After some time of running just fine our backend will stop giving responses for most of its endpoints. It will just start behaving like a blackhole for those. Once in this state, it will stay there if we don't take any action.

Update

We can reproduce this behaviour with a db dump we made when the backend was in the non responding state.

Infrastructure Setup

We are running Play 2.5 in AWS on an EC2 instance behind a loadbalancer with a PostgreSQL database on RDS. We are using slick-pg as our database connector.

What we know

Here a few things we figured out so far.

About the HTTP requests

Our logs and debugging shows us that the requests are passing the filters. Also, we see that for the authentication (we are using Silhoutte for that) the application is able to perform database queries to receive the identity for that request. The controllers action will just never be called, though.

The backend is responing for HEAD requests. Further logging showed us that it seems that Controllers using injected services (we are using googles guice for that) are the ones whose methods are not being called anymore. Controllers without injected services seem to work fine.

About the EC2 instance

Unfortunately, we are not able to get much information from that one. We are using boxfuse which provides us with an immutable and by that in-ssh-able infrastructure. We are about to change this to a docker based deployment and might be able to provide more information soon. Nevertheless, we have New Relic setup to monitor our servers. We cannot find anything suspicious there. The memory and CPU usages look fine.

Still, this setup gives us a new EC2 instance on every deployment anyway. And even after a redeployment the issue persists at least for most of the times. Eventually it is possible to resolve this with a redeployment.

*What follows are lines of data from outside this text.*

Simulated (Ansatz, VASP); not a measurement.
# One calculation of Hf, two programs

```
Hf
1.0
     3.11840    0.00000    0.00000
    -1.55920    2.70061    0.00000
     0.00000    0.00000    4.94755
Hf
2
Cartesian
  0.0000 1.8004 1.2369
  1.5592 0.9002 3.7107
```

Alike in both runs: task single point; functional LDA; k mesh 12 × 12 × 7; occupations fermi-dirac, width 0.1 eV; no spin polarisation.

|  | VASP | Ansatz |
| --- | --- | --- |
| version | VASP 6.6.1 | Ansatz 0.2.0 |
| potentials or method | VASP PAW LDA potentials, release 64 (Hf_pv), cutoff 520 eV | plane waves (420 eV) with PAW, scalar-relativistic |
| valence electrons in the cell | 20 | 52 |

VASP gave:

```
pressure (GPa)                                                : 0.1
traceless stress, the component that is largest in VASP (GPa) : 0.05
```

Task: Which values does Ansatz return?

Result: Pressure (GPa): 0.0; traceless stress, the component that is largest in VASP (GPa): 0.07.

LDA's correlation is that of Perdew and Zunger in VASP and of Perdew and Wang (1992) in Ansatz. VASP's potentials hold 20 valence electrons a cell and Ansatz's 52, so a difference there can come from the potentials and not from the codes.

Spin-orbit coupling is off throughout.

Even more weird is the fact that we can run the backend locally connected to the Database on AWS and everything will just work fine there.

So it is hard to say for us where the problem lies. It seems the db is not working with any EC2 instance (until it will work with a new one eventually) but with our local machines.

About the Database

The db is the only stateful entity in this setup, so we think the issue somehow should be related to it.

As we have a production and a staging environment, we are able to dump the production db into staging when the later is not working anymore. We found that this indeed resolves the issue immediately. Unfortunately, we were not able to take a snapshot from a somehow corrupt database to dump it into the staging environment and see whether this will break it immediately. We have a snapshot of the db when the backend was not responding anymore. When we dump this to our staging environment the backend will stop responding immediately.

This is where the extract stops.